[Amps] Working on my Darwin award

Manfred Mornhinweg manfred at ludens.cl
Wed Feb 26 15:01:08 EST 2014


> On a different note, I worked with Mass Spectrometers for a while.  I 
> don't know the rating of those BIG electromagnets, but if it tried to 
> take a wrench away, you just let have it.  It'd crush your hand 
> including bones.

Big magnets are great pranksters. There was a time when I had to service 
large servomotors, specialized for low inertia. Those things have a flat 
copper rotor, basically a set of printed coils and nothing else, 
rotating between two sets of really big and strong magnets. The magnets 
pull the housing of the motor together with great force. To open those 
motors, the technique is to remove the screws, then bolt some levers to 
the two end plates of the motor, and twist one motor end relative to the 
other. Unlike poles attract each other A LOT, but by rotating the plates 
by one magnet location, you have like poles facing each other, which 
repel each other just as strongly. When twisting the plates carefully, 
the motor easily comes apart as soon as the unlike poles no longer face 
each other fully. But if you twist them in some crooked position, so 
that the end plates jam in the housing, you can just keep twisting them 
until the repelling force becomes enough to overcome the jamming force. 
At that point, kaboom! You get the parts flying all through the room, 
maybe all the way through the roof, and hopefully not in your face. It's 
the well regarded magnetic cannon effect.

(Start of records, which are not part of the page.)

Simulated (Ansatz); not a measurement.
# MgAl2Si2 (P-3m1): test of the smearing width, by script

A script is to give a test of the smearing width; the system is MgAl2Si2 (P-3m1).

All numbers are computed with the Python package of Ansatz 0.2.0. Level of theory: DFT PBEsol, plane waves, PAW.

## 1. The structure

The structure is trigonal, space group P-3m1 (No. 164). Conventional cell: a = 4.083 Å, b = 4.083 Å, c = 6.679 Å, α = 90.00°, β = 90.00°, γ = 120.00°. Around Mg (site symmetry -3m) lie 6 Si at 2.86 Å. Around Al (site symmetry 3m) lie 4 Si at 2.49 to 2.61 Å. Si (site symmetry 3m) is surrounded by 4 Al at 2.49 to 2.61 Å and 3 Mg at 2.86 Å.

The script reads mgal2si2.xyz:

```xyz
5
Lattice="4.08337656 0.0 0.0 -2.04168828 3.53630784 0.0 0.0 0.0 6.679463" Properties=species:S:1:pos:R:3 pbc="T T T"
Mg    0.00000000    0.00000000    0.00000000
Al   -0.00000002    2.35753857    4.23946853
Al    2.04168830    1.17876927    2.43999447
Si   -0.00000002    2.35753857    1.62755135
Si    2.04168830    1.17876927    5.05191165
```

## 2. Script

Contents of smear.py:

After reassembly, the magnets need to be remagnetized, because they 
loose about half of their strength when the magnetic circuit is opened. 
This is done with a one turn winding that twists between those magnets. 
You simply apply a few thousand amperes to that wire, for a short 
moment. I did that with two truck batteries in series. One time the wire 
welded itself to the battery post and I couldn't rip it off quickly 
enough (with pliers, of course). The wire evaporated, and the next time 
that motor needed maintenance, I had to install a new magnetizing wire. 
At the factory they probably have a nice pulse generator, rather than 
banging the wire with pliers against a battery pole...

It's interesting to note that when the magnets are weak, the motors run 
much faster than normal. It's logical to anyone knowing 
electromagnetics, but looks counterintuitive for laymen.